— By JUDY SHERIDAN
Parker County commissioners heard a presentation about re-building Maddux Road from former district court judge Max Bennett at a very unconventional time Monday — right before the court’s regular session at 9 a.m.
The presentation was not listed on the court’s April 28 agenda, which was convened after Bennett concluded.
Parker County does not offer a public comment session during its regular meetings, requiring instead that requested items be placed on the agenda.
According to the 2014 Open Meetings Handbook, a public comment session is, in fact, a meeting — as defined by section 551.001(4)(B) of the Government Code — because the members of a governmental body “receive information from ... or receive questions from (a) third person,” and a governmental body must give notice of a public comment session.

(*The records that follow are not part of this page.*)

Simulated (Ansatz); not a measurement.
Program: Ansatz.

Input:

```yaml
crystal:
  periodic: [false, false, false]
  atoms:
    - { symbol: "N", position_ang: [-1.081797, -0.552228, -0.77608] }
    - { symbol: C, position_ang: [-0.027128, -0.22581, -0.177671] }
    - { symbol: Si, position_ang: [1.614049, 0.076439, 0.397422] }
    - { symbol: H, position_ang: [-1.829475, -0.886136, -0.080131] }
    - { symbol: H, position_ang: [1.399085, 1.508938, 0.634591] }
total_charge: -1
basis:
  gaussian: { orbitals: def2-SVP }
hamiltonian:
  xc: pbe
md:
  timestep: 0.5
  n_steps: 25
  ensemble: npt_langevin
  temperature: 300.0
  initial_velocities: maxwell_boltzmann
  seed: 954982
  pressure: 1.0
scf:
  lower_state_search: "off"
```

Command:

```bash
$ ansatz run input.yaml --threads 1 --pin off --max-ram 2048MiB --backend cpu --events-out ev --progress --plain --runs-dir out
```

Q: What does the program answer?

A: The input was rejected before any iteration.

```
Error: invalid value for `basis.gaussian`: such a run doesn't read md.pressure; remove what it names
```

However, County Attorney John Forrest said the unposted presentation by Bennett was not illegal because the court had not called the regular meeting, commissioners did not comment publicly and the item wasn’t actionable.
Bennett, as a former district judge, “has earned the honor to be recognized,” Forrest said.
Bennett may have stated more information than what he was limited to, Forrest said, namely stating his reason for being there and requesting that the item be put on the agenda in the future.
“Max had not requested to be on the agenda,” County Judge Mark Riley said later. “He just showed up. He is a retired district judge, and I wasn’t going to tell him he couldn’t say something.”
Bennett closed his presentation to the court by saying Maddux Road, located in west Parker County, is unsafe.
“Clark Gardens is on that road,” he said, “and thousands of people go into Clark Gardens every day.”
A letter he handed out to commissioners states that improvements to Maddux were promised as part of the Parker County Transportation Bond program, which Riley denies.
The letter further states that Riley told Bennett the road would be rebuilt by Jan. 1, 2014, which Riley also denies.
An April 7 conversation with Precinct 2 Commissioner Craig Peacock is mentioned in the letter, stating that Peacock told Bennett that he’d heard the bid for the road had come in at $1.5 million, but only $1 million was available. Bennett said Peacock told him he thought Precinct 2 could do the work for the lesser amount and was considering getting started this summer.
“My neighbors and I want a proper road,” Bennett wrote, saying he asked Peacock whether the county had the expertise and equipment to deal with the road’s drainage and safety issues.
“We presumed that we would get one when we voted for and supported the transportation bond issue,” he wrote. “There is a dangerous unbanked curve on the road where several accidents have occurred.”
Peacock later confirmed Bennett’s statements, saying between $800,000 to $1 million is all the funding that’s available.
“I think we could do it ourselves and do a good job,” he said, “but it might not be this week or the next.”
Peacock said his predecessor, Charles Brinkley, put Maddux on a list of potential transportation bond projects which included Poolville Cutoff Road and Old Agnes Road, both which have now been completed.
Bennett’s letter concludes with requests for the bid forms and engineering specifications for the road, as well as the bids received; motions and votes on re-bidding the job; the most recent traffic count for Maddux, as well as the pre- and post-construction traffic counts for roads that have been improved with transportation bond funds; and the amount of funds available from the sale of any authorized but unsold transportation bonds.
Maddux Road was never authorized as a transportation bond project by a specific vote, Riley said, and the public knew that to be the case.
“The Western Loop, Pojo Road in Springtown and FM Road 1187 in Aledo were the only bond projects [we committed to],” he said, “All the other ones the court said if the money’s available.”
Maddux Road did go out for bids, Riley said, and the bids came in around $1.4 million — “too high for a road of that traffic count.” In addition, the low bidder had been “slow” managing past projects, he said.
“We discussed and rejected it in open court,” he said.
“The road needs repair,” Riley said. “The matter is how much money should be put on a road that has mostly pass-through, rather than local, traffic.”
The court has authorized engineering firm Freese and Nichols to come up with a prioritized list of projects countywide, he said, and Maddux Road will be considered as part of that.
‘We will look at how to approach it,” he said, “whether the commissioner does it or [the court] hires it done.”
Peacock will do a traffic count of the road, he said.